This isn’t a polished product you’d want to use for serious training just yet. Bennett calls it a pre-alpha version made for other developers to tinker with. Still, the implications are huge for anyone tired of subscription traps on health trackers.
The 24-hour sprint
Bennett started working on the project on June 1 with a clear goal in mind. He wanted to prove that the Whoop 5.0 could function without its required subscription. By the next evening, he had a working app that visualized the sensor data.
23.5 hours later... there's an app and it's open source.
— Bennett (@b_nnett) June 2, 2026
It tracks activities & sleep. It has full sensor support: HR, SpO2, HRV, Temperature, Motion, etc. https://t.co/CNR4f9c8iI pic.twitter.com/vbIpH4AUnL
The app tracks activities and sleep while supporting HR, SpO2, and HRV metrics. Everything processes locally on your device. No cloud sync. No data leaves your phone. Bennett made sure to emphasize that the project doesn’t bypass any paywalls or interact with Whoop’s systems in any way. It just reads the raw data directly from the sensor.
Whoop 5.0 gets an open-source alternative
The Whoop 5.0 has been a popular fitness tracker since its launch. But the subscription model annoyed a lot of users. Bennett’s project taps into that frustration by showing what’s possible when hardware isn’t locked behind a paywall.
The GitHub repo for the project already has some traction. People are asking if Whoop will sue him. Bennett’s response was surprisingly calm. He said he hopes Whoop just asks him to take it down rather than waste everyone’s time with legal action.
“This repo contains no code or API created, owned, or licensed by Whoop,” Bennett wrote in his disclaimer.
Not ready for mainstream use
Bennett is being very clear about the current state of the Goose app. It’s not a drop-in replacement for the official Whoop app. The interface is basic. The data might need some validation. He’s not ready to put this on the App Store just yet.
“I will publish a version to the App Store, give me time to make it good,” he said in a follow-up post.
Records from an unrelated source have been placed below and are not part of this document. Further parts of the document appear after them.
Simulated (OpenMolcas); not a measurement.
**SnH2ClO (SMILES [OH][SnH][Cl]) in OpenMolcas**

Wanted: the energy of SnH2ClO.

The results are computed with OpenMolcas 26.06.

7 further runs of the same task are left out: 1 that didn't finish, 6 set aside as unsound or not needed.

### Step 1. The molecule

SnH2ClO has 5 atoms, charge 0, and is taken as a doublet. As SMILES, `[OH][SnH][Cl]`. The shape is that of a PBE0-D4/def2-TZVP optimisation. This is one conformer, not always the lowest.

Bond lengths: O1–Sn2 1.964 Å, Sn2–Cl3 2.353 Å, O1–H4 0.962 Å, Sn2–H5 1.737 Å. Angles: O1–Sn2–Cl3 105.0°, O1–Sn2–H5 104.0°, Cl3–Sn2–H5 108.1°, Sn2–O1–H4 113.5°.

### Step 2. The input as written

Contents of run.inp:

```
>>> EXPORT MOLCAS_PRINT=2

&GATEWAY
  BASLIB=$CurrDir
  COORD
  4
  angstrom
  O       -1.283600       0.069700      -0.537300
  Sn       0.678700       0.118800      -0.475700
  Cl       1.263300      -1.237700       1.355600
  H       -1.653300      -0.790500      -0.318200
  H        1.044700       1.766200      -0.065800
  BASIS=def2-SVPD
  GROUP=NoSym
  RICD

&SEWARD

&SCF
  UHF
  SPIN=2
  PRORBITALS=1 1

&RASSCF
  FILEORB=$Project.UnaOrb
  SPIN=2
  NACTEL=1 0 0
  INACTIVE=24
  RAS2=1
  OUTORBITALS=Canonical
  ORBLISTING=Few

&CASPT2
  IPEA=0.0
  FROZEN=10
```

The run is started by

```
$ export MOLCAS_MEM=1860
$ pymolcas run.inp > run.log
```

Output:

For now, the project exists as a proof of concept. Developers can study the code and see how to extract data from the Whoop 5.0.
The bigger picture
This situation reminds us of similar battles between hardware makers and open-source developers. We saw something similar just a few days ago when someone reverse-engineered the Oura Ring. Such projects often get shut down eventually. But they force companies to think about their business models.
The fitness tracker market is getting crowded. Companies like Whoop, Garmin, and Apple are all fighting for the same users. Subscription fatigue is real. People don’t want to pay monthly fees for devices they already own.
Bennett’s project shows that the technology exists to make hardware work without subscriptions. The question now is whether companies will adapt or double down on the subscription model.
One commenter pointed out that the actual hardware might cost as little as $20. That’s a stark contrast to the $30+ monthly subscription fee. It makes you wonder where the real value lies in these devices.
Bennett mentioned he worked with Codex to write some of the code. He said he did most of the directing and problem-solving while the AI handled the actual coding. That’s the modern way of building software in 2026.